In 1999, while drinking a beer at a friend's flat, I reached for a shelf where a small brochure titled 'Mongolia' lay. I opened the book, and that was it. Black and white, high-contrast photographs of people, empty spaces, big sky, and horses. I knew immediately that I had to go there. And as soon as possible. That was what I always dreamed about. Mongolia. Rugged and beautiful... and wild.
In 2003, I landed in Ulan Bator for the first time, with my childhood friend, Damian. My first impression was depressing. Ulan Bator looked like a crumbling concrete collective farm. As happens in life, chance led us to what turned out to be the first guesthouse ever built in Mongolia: Gana's Guesthouse. That's how I met Gana, and so the story begins.

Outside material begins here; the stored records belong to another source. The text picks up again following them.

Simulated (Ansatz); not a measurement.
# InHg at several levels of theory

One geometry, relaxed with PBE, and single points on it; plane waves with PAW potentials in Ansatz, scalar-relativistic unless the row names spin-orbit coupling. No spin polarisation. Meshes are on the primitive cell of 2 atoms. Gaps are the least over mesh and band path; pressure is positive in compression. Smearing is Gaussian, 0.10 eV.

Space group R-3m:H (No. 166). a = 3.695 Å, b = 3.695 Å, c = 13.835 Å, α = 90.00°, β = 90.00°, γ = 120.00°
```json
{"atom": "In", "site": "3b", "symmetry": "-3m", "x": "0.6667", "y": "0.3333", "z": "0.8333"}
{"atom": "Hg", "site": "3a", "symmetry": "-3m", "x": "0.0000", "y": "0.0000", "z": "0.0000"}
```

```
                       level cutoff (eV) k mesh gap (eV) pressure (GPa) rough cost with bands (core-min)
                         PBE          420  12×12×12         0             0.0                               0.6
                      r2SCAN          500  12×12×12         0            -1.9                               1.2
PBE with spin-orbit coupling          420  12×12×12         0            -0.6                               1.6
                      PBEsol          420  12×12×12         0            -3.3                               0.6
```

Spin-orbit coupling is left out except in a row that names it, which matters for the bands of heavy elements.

In 2005, Pawel, my best friend, joined me. And so we created a crazy trio, giving ourselves Mongolian names. I became Zhizhig Bawgai, or Little Bear; Pawel became Khalzan Chono, or Bald Wolf; and Damian became Sakhaltai Yamaa, or Bearded Goat. To this day, 2025, we meet people scattered throughout the north who remember us and our Mongolian names. And that's fantastic.
Between 2003 and 2007, my circle of Mongolian friends slowly grew. Zorigoo appeared, and above all, Gana, Zorigoo's brother, with whom I went on my first wild horseback riding adventures across the northern province of Mongolia. This place, Khövsgöl Province, has become my second home. In 2009, I met Baggy, curious, intelligent and fearless guy, a close friend of Zorigoo and Gana. He became my best friend. This friendship lasts till this day.
It's thanks to him that everything that happened between 2009 and 2015 would never have happened. Thanks to him, I met the Tsataan people, a tribe living with reindeer in the northern mountains. Thanks to him, we managed to enter a small illegal gold mine. Thanks to him, I was able to capture a Mongolian wedding on film. Thanks to him, we met countless families living traditionally in the vast expanses of the north. And thanks to him, after years on horseback, I can gallop for hours side by side with Mongolians, as if I were one of them.
Somewhere along the way, I slowly became a conscious photographer, beginning to understand the beauty of photography. Slowly, sitting on my horse and looking at it all, I realized that what I see wouldn't last forever. I saw changes happening before my eyes. Chinese motorcycles were replacing horses, asphalt covered the muddy steppe roads, satellite dishes were appearing next to yurts, electricity was reaching every village. The internet and smartphones were coming. Russian UAZs were turning into Landcruisers. The speed of change in Mongolia was incredible. I captured as much as I could on film.
In all, over the years, I had traveled approximately 4,000 km on horseback, slept in tents for several hundred nights, and warmed myself by hundreds of campfires. I experienced stories I'd only read about in books. I lived a fairy tale. In the evenings, by the fire and with vodka, I listened to Baggy's childhood stories, learned the Mongolian language, and at night, listening to the howling of the wolf, I looked at the millions of stars above my head, at the magnificent Milky Way and the Great Bear, which became my travel companion, like Baggy, Chono, and Yamaa.
These photographs are a record of those incredible moments, places, and people I met. They are a record of a world that will likely never return. A record of the disappearance of a certain people, the nomads of Central Asia, the Mongols. Everything I have lived through, seen, learned, and experienced has become a part of me. A better part.